Sometimes, there are cases when we need a Search Solution for a hobby project but don’t want to spend extra time and money in having a Lucene
or some other form of abstraction of Lucene
, such as Solr
or ElasticSearch
. If you’re working with MySQL
(or even better, with Postgres
), then you’re in luck – there’s a way to have a quick and dirty search solution for your dear project.
We could use ElasticSearch… but that would be expensive
Before we go on looking at the solution, let’s look at the problems with using ElasticSearch
for a hobby project in a bit more detail.
To use ElasticSearch
, you need to know what you want to index, and what analysers to use to effectively search through your documents.

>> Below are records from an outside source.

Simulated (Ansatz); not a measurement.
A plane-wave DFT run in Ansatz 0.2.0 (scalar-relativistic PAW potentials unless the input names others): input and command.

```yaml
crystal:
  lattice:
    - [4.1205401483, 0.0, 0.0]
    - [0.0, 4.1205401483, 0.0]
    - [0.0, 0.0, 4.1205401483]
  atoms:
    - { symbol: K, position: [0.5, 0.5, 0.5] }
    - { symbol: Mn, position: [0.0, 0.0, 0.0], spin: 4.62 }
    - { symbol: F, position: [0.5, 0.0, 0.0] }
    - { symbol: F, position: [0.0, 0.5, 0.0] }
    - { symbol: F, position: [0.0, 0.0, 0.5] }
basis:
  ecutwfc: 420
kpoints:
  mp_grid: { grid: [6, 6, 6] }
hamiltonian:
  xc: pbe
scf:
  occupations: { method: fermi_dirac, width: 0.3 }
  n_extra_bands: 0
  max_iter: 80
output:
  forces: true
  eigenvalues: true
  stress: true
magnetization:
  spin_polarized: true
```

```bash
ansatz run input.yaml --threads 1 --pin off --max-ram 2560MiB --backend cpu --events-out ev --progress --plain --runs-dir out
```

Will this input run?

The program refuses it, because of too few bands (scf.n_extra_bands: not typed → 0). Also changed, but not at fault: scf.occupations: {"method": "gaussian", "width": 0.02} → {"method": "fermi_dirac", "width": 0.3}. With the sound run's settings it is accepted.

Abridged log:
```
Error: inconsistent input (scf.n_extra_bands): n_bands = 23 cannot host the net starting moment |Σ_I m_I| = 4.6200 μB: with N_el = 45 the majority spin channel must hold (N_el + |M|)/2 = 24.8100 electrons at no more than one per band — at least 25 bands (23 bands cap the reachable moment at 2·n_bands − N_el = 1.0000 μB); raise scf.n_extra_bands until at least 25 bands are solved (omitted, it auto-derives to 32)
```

You then have to implement a mechanism that triggers insertion or updating of new documents to your ElasticSearch
index – this is usually done through some form of messaging if you want to do this properly – if you go this route, you have to have something that’s getting notified about these new messages to insert documents to ElasticSearch
.
You could also go with the polling
(pull) route, where you poll the database for changes by looking at the timestamps and upserting
documents to ElasticSearch.
This is all a lot of extra effort, and quite a bit more money needed to set something like this up unless you have your own dedicated box.
MySQL LIKE Operator
Hmmmm… let’s see, one search solution could be as simple as using the LIKE
operator.
SELECT ...
WHERE column LIKE '%keyword%'
One problem with this though is that it scales poorly as your dataset becomes larger.
MySQL Full-text Search
The better way of implementing a poor man’s solution is using MySQL full-text search.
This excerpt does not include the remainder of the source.